I believe the function of internalized feelings of shame is often to hold back grief. Rejecting a part of ourselves as sullied and vile because of what happened to us allows us to break the timepiece and stay in the moment of terror, rather than to move forward to face our little self and grow. Who are we with the inclusion of all of our scars and sorrows? Every time we pause to allow another’s judgment to creep in to how we picture ourselves, we disallow ourselves comfort for whatever we are appearing “less than” in comparison. I pride myself on respecting other’s boundaries and needs, so my neighbor’s observation on the state of my patchwork-grass exposed a lack of attention that didn’t fit with how I wanted to be seen.

Going further into the wasteland of shame, I find the aloneness with which I cope each day appears as a scrubby tree whose branches crackle in reminder that if I had a partner or a child or family, my lawn would be nicer because there would be someone to remind me about it and to help me maintain it. A Cheshire-grin jackrabbit hops by, noting that I also “should” be productive and work hard and never stop moving. This is a trauma-time loop where I believed I could prevent the next incident of abuse by staying ahead of it; knowing when it would occur could stop it, so I thought. Finally I arrive at my destination, a small pit of murky water. Here I find my grief. I feel outside of time as I pause in this place. What arises is an awareness that I felt “safe” because I perceived myself to be following the rules of being a good neighbor. By doing so, I thought I would be able to maintain positive relationships with the neighbors I like. The humiliation of shame-induction rises up and the water goes black. The sense in me is that there is no safe place, no way to undo it, no path through which I can go where I won’t be hurt. I am trapped, helpless and alone. My best effort wasn’t good enough and when the cost is body and psychic violation of the nature I experienced as child, failure really matters. Shame, reaching out into oozy mud, covers me. Shame is a tar pit and grief is the only water that dissolves it.

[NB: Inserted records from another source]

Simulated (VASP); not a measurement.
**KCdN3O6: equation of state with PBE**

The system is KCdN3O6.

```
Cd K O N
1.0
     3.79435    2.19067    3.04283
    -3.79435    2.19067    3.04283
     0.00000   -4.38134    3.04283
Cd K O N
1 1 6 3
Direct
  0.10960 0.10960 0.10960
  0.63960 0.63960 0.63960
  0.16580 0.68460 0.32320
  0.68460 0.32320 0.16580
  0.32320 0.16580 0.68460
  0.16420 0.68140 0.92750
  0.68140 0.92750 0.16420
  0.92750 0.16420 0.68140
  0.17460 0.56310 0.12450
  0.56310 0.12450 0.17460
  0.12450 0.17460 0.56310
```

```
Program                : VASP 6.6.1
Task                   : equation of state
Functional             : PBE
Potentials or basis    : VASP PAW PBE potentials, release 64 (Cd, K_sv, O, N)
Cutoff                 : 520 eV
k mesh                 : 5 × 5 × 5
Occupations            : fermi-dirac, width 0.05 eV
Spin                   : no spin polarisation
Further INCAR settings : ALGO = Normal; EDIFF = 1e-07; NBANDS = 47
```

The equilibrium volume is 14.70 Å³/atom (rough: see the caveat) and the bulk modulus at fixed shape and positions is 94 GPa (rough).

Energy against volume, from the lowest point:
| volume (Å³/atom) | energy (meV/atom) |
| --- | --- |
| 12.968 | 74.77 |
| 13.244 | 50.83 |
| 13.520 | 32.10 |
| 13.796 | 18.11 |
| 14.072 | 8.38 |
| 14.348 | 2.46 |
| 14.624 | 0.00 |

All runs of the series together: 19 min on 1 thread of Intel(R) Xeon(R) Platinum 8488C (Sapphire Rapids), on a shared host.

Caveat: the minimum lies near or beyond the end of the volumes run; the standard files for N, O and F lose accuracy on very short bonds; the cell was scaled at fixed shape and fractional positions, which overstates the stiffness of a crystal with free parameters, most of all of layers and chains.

I see her finally, the little self who doesn’t know how to maintain a lawn because she was never taught how to do so. The little self who thought being quiet and staying inside her plat of land would be enough to win favor. The little self who just wanted to have her own home where she wouldn’t be hurt, and who marveled at the dandelions because they made her happy. One tiny moment—a ten second interaction—cast me into the wilderness of my shame and it took me hours to find my little self and transform tar to water. Tears finally come. Judgement is irrelevant when I know I met myself today in this exploration and it was worth it. Sure, I’ll buy a stick to dig out some of the blossoms, but I’ll leave plenty there to mark the pathway out of my shame and back to myself.

Naturally Mindful

No Shade: Connecting with the Fullness of Nature

We had a very warm spell where I live this week. As I spent time outside, I repeatedly experienced a sensation of “too much sun.” I wasn’t sure how it could be possible for there to be too much sun, or why everything felt plastic and excessively green. Finally, it dawned on me that, although the temperature was pushing 90⁰ F, the leaves were only just starting to come out on the trees. Save the shadows of bare branches and objects like houses, there were no patches in which I could pause for a moment to get a break from the sun. Something in the “not quite right” and uneasiness of the moment led me to ponder more completely the ways in which I connect to Nature for today’s #NaturallyMindful Monday.

I experience an inner paradox in my relationship with Nature. I have had some of my deepest feelings of awe and wonder in natural settings and am continually reminded of the presence of Goddess in green spaces. At the same time, I am nearly phobic of insects like ticks, easily physically overwhelmed by heat, and triggered by the activities of humans while outside. My desire to seek Goddess in Her Wilds becomes tenuous when I’m not in a balmy, mildly sunny, park-like setting. I feel a sense of hypocrisy and disappointment in myself for not loving every breathe of hiking untrailed pathways, splashing in muddy rivers and falling asleep to the crackle of the campfire. I believe, though, that I am not alone in my discomfort and that there are many people who, for various reasons, would benefit from a deeper relationship with Nature but who are also cautious in their embrace of all She has to offer.

Goddess as Earth is not only gentle and sweet. She has fiery tempers, walls of tears, barren hollows and deep pits of rock and soil. She sweeps away with wind and tumbles down with jolts. I find much resonance in the fact that we cannot choose the weather in any one location in which we find ourselves, just as we cannot dictate our fate on more ethereal plains. Consider also that significant amounts of our money and energy in life are spent protecting ourselves from Her in hovels of concrete and wood and maneuvering ourselves through Her in cages of glass, plastic, metal and rubber. And each time we think we’ve conquered Her as a species, She shapeshifts straight through our boundaries.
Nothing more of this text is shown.